I'm trying to load data from GCS bucket and publish content to pubsub and bigquery. These are my pipeline options:
options = PipelineOptions(
project = project,
temp_location = "gs://dataflow-example-bucket6721/temp21/",
region = 'us-east1',
job_name = "dataflow2-pubsub-09072021",
machine_type = 'e2-standard-2',
)
And this is my pipeline
data = p | 'CreateData' >> beam.Create(sum([fileName()], []))
jsonFile = data | "filterJson" >> beam.Filter(filterJsonfile)

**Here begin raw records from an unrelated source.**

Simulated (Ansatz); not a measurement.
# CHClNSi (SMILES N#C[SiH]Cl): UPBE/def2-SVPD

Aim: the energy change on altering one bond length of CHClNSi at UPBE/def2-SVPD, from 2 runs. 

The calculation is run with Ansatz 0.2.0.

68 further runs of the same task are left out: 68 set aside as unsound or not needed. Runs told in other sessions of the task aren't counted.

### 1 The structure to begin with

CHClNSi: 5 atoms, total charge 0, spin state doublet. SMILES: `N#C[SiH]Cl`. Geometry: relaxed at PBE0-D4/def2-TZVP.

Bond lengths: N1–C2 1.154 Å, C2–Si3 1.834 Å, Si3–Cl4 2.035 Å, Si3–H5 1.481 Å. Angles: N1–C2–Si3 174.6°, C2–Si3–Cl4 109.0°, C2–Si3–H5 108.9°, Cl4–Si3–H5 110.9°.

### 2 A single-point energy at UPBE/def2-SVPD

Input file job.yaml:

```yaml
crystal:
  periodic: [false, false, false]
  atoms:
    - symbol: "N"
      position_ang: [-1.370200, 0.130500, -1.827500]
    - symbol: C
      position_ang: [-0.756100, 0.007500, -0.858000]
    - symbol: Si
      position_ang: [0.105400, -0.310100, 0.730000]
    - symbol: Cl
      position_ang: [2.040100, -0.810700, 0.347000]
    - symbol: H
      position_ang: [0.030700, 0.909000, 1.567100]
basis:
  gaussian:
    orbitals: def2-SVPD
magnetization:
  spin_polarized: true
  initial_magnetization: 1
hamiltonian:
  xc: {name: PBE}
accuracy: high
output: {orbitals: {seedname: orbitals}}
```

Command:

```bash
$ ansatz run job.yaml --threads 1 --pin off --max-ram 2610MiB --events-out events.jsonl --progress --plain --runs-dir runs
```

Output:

JsonData = jsonFile | "JsonData" >> beam.Map(readFromJson)
split_data = JsonData | 'Split Data' >> ParDo(CheckForValidData()).with_outputs("ValidData", "InvalidData")
ValidData = split_data.ValidData
InvalidData = split_data.InvalidData
data_ = split_data[None]
publish_data = ValidData | "Publish msg" >> ParDo(publishMsg())
ToBQ = ValidData | "To BQ" >> beam.io.WriteToBigQuery(
table_spec,
#schema=table_schema,
create_disposition=beam.io.BigQueryDisposition.CREATE_IF_NEEDED,
write_disposition=beam.io.BigQueryDisposition.WRITE_APPEND)
The data is flowing fine in InteractiveRunner but in DataflowRunner it is showing an error like
ValueError: Invalid GCS location: None. Writing to BigQuery with FILE_LOADS method requires a GCS location to be provided to write files to be loaded into BigQuery. Please provide a GCS bucket through custom_gcs_temp_location in the constructor of WriteToBigQuery or the fallback option --temp_location, or pass method="STREAMING_INSERTS" to WriteToBigQuery. [while running '[15]: To BQ/BigQueryBatchFileLoads/GenerateFilePrefix']
It is showing error of GCS location and suggest to add temp_location. but I have already added temp_location.